Considering the idea of a separate meter that measures RF from the antenna:
The practicalities of this depend on A)if you are hoping for a meter that can show signals down to the noise floor of your scanner or if you want something that will detect a 4watt handheld 100 feet away eg for use with closecall. and B) if a 'precise' signal meter is actually any use.
Unless you are in a little valley in the countryside a scanner antenna will always be picking up lots of radio signals, often fairly strong, such as 88-108MHz broadcast stations, pager transmissions, mobile phone signals consisting of fraction of a second bursts, UHF TV transmissions, tetra base stations and aircraft overhead.
When your scanner stops on a signal an s-meter connected to the antenna cable will still be getting lots of other signals as well.

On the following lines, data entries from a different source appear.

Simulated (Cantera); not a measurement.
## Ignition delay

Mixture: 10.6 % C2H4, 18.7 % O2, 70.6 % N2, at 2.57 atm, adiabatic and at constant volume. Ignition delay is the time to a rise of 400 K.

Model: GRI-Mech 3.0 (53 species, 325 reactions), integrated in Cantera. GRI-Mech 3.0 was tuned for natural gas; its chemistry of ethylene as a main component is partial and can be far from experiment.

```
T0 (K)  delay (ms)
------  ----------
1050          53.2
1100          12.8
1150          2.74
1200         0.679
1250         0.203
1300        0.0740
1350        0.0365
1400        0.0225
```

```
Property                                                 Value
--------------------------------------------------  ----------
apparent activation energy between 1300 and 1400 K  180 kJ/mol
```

A sensitive wideband signal strength meter will be constantly showing an ambient RF level of something like -60dBm with an indoor antenna or -45dBm with a rooftop antenna and jumping around as flight 207 from Magaluf calls ATC. The ambient RF might be hotter than that if there is a tetra base on a hill beaming towards you or a mobile phone base on a block of flats you can see out of the window.
That could be an interesting project to build anyway but it's not what you are asking for.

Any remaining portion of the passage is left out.